Let us now consider less favorable scenarios for extraction of instruction-level parallelism by a run-time hardware scheduler

Question:

Let us now consider less favorable scenarios for extraction of instruction-level parallelism by a run-time hardware scheduler in the hash table code in Figure 3.14 (the general case). Suppose that there is no longer a guarantee that each bucket will receive exactly one item. Let us reevaluate our assessment of the parallelism available, given the more realistic situation, which adds some additional, important dependences.
Recall that in the ideal case, the relatively serial inner loop was not in play, and the outer loop provided ample parallelism. In general, the inner loop is in play: the inner while loop could iterate one or more times. Keep in mind that the inner loop, the while loop, has only a limited amount of instruction-level parallelism. First of all, each iteration of the while loop depends on the result of the previous iteration. Second, within each iteration, only a small number of instructions are executed.
The outer loop is, on the contrary, quite parallel. As long as two elements of the outer loop are hashed into different buckets, they can be entered in parallel. Even when they are hashed to the same bucket, they can still go in parallel as long as some type of memory disambiguation enforces correctness of memory loads and stores performed on behalf of each element.
In reality, the data element values will likely be randomly distributed. Although we aim to provide the reader insight into more realistic execution scenarios, we will begin with some regular but non-ideal data value patterns that are amenable to systematic analysis. These value patterns offer some intermediate steps toward understanding the amount of instruction-level parallelism under the most general, random data values.
a. Draw a dynamic dependence graph for the hash table code in Figure 3.14 when the values of the 1024 data elements to be inserted are 0, 1, 1024, 1025, 2048, 2049, 3072, 3073, . . . . Describe the new dependences across iterations for the for loop when the while loop is iterated one or more times. Pay special attention to the fact that the inner while loop now can iterate one or more times. The number of instructions in the outer for loop will therefore likely vary as it iterates. For the purpose of determining dependences between loads and stores, assume a dynamic memory disambiguation that cannot resolve the dependences between two memory accesses based on different base pointer registers. For example, the run time hardware cannot disambiguate between a store based on ptr Update and a load based on ptrCurr.

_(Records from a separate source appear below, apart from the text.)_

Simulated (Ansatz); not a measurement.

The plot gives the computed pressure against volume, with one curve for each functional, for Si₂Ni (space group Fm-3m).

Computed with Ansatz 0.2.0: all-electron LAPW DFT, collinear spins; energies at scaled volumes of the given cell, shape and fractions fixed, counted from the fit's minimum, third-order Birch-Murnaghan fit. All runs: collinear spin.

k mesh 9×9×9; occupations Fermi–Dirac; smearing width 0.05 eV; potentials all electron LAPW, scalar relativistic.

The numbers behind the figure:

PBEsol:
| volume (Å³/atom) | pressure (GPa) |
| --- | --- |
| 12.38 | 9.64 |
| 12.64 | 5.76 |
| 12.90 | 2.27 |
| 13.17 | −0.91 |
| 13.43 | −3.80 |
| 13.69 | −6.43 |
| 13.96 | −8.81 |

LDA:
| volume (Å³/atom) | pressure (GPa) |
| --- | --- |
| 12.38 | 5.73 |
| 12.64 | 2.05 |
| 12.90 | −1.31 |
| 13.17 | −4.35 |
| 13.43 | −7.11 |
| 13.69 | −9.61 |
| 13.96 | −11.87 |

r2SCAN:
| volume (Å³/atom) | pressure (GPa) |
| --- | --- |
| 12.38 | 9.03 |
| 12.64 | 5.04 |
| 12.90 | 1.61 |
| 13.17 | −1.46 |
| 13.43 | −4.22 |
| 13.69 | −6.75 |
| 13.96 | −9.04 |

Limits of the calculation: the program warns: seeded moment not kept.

b. Assuming the dynamic dependence graph you derived in part (a), how many instructions will be executed?
c. Assuming the dynamic dependence graph you derived in part (a) and an unlimited amount of hardware resources, how many clock cycles will it take to execute all the instructions you calculated in part (b)?
d. How much instruction-level parallelism is available in the dynamic dependence graph you derived in part (a)?
e. Using the same assumption of run time memory disambiguation mechanism as in part (a), identify a sequence of data elements that will cause the worst-case scenario of the way these new dependences affect the level of parallelism available.
f. Now, assume the worst-case sequence used in part (e), explain the potential effect of a perfect run time memory disambiguation mechanism (i.e., a system that tracks all outstanding stores and allows all non-conflicting loads to proceed). Derive the number of clock cycles required to execute all the instructions in the dynamic dependence graph. On the basis of what you have learned so far, consider a couple of qualitative questions: What is the effect of allowing loads to issue speculatively, before prior store addresses are known? How does such speculation affect the significance of memory latency in this code?
g. Continue the same assumptions as in part (f), and calculate the number of instructions executed.
h. Continue the same assumptions as in part (f), and calculate the amount of instruction-level parallelism available to the run-time hardware.
i. In part (h), what is the effect of limited instruction window sizes on the level of instruction-level parallelism?